Murmurs: Black Women Now Lead Portland Fire and Police Bureaus

In other news: Mobile sports betting contract is a jackpot.

BLACK WOMEN NOW LEAD FIRE AND POLICE BUREAUS: Portland carries a reputation as the whitest city in America—but it is led by black women in a way matched by no other major U.S. city. On June 13, City Commissioner Jo Ann Hardesty appointed Sara Boone as chief of Portland Fire & Rescue. Boone is the first black woman to lead the fire bureau, and joins the city's first black woman police chief, Danielle Outlaw. An examination of department directories of the 100 largest cities in the U.S. shows Portland is the only one of those cities with a black woman leading the police and fire departments. "African American women have always been qualified to fill these roles in our communities," Hardesty tells WW. "It's wonderful they are finally being recognized as the leaders they have always been."

SPORTS-BETTING CONTRACT IS A JACKPOT: The Oregon Lottery Commission this week released details of what it will pay SBTech, the Isle of Man-based contractor it recently hired to build a platform for mobile sports betting. SBTech will receive 19 percent of gross gaming revenue, which is the money left after paying winners. That percentage is about twice what a staff memo in April said the agency would pay. Lottery spokesman Matt Shelby says the difference is that the earlier number was based on net rather than gross revenue. Total projected payment to SBTech over three years: $26.8 million. The lottery still won't release details of two competing bids, but Shelby says all three contractors had "relatively similar cost." "What pushed SBTech over the top," he adds, "was their emphasis on player experience and ability to compete with black-market operators."

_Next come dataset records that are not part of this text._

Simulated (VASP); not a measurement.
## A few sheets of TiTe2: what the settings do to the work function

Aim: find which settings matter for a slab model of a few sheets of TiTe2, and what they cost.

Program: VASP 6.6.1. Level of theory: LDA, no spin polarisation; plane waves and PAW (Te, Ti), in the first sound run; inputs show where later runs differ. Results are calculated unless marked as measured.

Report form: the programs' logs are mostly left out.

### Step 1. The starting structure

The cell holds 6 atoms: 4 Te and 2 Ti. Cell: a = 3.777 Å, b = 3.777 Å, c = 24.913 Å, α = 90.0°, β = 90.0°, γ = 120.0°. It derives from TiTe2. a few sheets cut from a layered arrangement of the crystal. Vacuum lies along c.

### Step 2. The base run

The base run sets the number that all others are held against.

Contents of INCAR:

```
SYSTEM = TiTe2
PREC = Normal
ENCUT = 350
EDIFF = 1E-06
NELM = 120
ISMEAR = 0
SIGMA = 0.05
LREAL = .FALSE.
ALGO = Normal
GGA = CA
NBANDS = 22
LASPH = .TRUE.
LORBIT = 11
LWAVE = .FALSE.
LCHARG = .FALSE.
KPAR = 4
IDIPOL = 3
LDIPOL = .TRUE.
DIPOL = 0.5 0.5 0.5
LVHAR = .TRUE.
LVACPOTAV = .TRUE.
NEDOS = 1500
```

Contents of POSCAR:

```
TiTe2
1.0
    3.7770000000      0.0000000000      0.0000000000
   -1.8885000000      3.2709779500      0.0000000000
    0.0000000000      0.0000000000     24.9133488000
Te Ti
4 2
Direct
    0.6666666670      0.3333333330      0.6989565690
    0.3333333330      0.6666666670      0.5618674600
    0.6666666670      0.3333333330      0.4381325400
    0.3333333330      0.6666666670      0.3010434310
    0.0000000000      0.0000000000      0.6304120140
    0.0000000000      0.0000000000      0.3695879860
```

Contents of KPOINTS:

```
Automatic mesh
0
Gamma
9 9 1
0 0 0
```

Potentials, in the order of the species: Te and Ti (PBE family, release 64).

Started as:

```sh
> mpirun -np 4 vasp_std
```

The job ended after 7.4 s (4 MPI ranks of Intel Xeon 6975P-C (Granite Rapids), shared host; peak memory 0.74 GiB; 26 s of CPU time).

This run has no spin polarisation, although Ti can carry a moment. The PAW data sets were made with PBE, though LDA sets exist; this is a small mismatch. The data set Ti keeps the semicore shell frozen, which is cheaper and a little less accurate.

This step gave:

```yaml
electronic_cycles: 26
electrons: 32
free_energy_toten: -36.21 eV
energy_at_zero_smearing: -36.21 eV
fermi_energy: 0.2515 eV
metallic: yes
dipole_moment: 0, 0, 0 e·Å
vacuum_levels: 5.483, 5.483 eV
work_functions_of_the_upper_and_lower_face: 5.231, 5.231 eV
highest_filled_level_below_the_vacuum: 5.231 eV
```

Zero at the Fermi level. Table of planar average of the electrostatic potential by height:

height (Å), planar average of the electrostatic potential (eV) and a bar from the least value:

GREG SMITH'S PROJECTS REACH KEY VOTES: On June 20, the Oregon Transportation Commission is scheduled to decide whether to fund two $25 million rail projects—one in Nyssa in Malheur County and one in the Mid-Willamette Valley. As WW previously reported ("Both Sides Now," May 29, 2019), state Rep. Greg Smith (R-Heppner) was on the legislative committees that created and approved funding for both projects, and also got paid as a private consultant to manage them. Independent financial reviews have raised serious questions about both Smith projects, but Gov. Kate Brown's spokeswoman, Kate Kondayen, says the governor, who appoints OTC members, will not intercede in the commission's decision. "The governor expects all boards, commissions and agencies to do their due diligence on any project," Kondayen says, "and use their expertise to make recommendations that benefit the state and her people, and that's the case here."

SCHOOL DISTRICT SAYS MORE HOUSING IMPROVES OUTCOMES: Portland Public Schools sees a high-profile housing bill as a solution for racially imbalanced schools. Officials with the district are lobbying for House Bill 2001, which would allow duplexes, triplexes and quads in single-family neighborhoods in Portland. "There is ample research to show that student outcomes improve when schools are more balanced by race/ethnicity and income," wrote PPS lobbyist Courtney Westling in June 11 testimony. "Any measures that support desegregation of housing will work hand in hand with the Student Success Act"—the tax increase for schools—"that the Legislature recently approved."